Ahmed Sami Abdel Fattah
Turkish President Recep Tayyip Erdogan has sacked Central Bank Governor Murat Cetinkaya and appointed his deputy in his place, raising more question marks about the future of the Turkish economy, which has been falling in the wake of Ankara’s backing terrorist militias in the region.
Cetinkaya is the first governor to be dismissed since 1980, when the military sacked Ismail Hakki Aydogdu.
The Turkish laws stipulate that the central bank’s chief cannot be dismissed unless his health conditions affect his job, or he was indicted in a graft case, or proved he runs a commercial business.
Although the dismissal of Cetinkaya violated the Turkish laws, Erdogan said he had to sack the central bank’s chief for high interest rates. Cetinkaya increased the rates to lure foreign investment inflows.
The Turkish lira weakened 2.5% against the dollar after Cetinkaya’s dismissal.
The Turkish media said that Ali Babacan, Turkey’s former economy minister, resigned his membership of the ruling Justice and Development Party (AKP) over “deep differences” with the party’s direction. Babacan said he rejected lower interest rates, according to the Turkish media.
The dismissal of the central bank’s governor is a result of wider authorities given to the Turkish president according to the recent constitutional amendments. Erdogan now has absolute executive powers and can issue a decree without referral to parliament.

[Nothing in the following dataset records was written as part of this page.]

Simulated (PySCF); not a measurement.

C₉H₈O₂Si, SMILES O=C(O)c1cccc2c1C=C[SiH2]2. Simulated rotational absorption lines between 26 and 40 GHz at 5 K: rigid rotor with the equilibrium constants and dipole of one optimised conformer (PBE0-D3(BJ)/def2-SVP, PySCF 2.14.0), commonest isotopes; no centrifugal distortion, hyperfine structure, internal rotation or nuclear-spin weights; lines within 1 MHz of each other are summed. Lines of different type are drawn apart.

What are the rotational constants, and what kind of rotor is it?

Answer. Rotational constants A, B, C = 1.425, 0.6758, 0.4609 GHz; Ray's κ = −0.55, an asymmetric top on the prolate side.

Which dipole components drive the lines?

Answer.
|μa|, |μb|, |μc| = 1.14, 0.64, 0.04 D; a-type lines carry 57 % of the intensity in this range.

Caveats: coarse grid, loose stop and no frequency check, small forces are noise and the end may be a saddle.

Researcher Mohamed Hamed, an expert on Turkish affairs, said the sacking of Turkey’s central bank governor as part of Justice and Development Party’s endeavors to control all of the state’s institutions.
“These endeavors will have a negative impact on the Turkish economy as Erdogan’s government undermines the free market economy. That will push investors to pull out the Turkish market, and look for other markets,” Hamed told THE REFERENCE.